APPD Market Report Article

Beijing

February 12, 2026

Weak consumption hindered brand expansion, yet segments are driven by emotional value

  • Total retail sales of consumer goods recorded negative growth for the year (down 3.1% YTD), prompting a generally cautious approach to store expansion among brands and increasing the surrender pressure across traditional sectors.
  • Fast food, IP-driven consumption, ACG and outdoor apparel continued to attract strong footfall, showing consumers’ preference for emotional consumption and experience-led offerings amid increased price sensitivity.

New supply was concentrated in the first half, with a notable slowdown in pipelines in the second half

  • Total new supply in 2025 exceeded 800,000 sqm, roughly half of the 2024 total, yet still slightly above the 2022–2023 average, signalling a more rational supply pipeline.
  • In the second half of the year, deliveries contracted sharply and were largely in the suburban market, creating a buffer for the absorption of existing stock in the urban market.
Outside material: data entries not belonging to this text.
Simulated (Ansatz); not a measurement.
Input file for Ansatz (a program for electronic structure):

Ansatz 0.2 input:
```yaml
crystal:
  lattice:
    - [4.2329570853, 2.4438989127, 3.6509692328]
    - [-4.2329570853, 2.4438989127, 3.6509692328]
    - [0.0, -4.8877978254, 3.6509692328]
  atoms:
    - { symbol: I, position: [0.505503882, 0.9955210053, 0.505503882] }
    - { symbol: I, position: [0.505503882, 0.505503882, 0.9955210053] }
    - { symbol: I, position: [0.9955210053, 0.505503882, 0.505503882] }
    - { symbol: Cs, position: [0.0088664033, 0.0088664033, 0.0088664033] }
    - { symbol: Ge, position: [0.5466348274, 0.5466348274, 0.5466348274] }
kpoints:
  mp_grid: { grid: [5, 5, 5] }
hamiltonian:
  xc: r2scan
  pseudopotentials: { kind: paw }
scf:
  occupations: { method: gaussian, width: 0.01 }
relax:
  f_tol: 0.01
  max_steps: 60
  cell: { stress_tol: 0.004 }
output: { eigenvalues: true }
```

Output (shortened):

Downward pressure on rents intensified, with divergent performance among projects

  • With tenant budgets tightening and market competition intensifying, net effective rents in the urban market declined by 2.5% q-o-q by the end of 2025, widening the annual y-o-y decline to 9.5%.
  • Market yields in the urban market decompressed continuously during the quarter.

Outlook: Rents are expected to remain under downward pressure in the short term

  • Looking ahead to 2026, a substantial recovery in consumer confidence will depend on broader macroeconomic stabilization and improving household income expectations.
  • Core assets with superior locations and strong operating capabilities are already leading the market to a floor through brand refreshes and tenant-mix restructuring. Efficient operations and sharp market insight will drive Beijing’s retail market into a new era.

Note: Financial and physical indicators are for the Urban retail market. Data is on an NLA basis.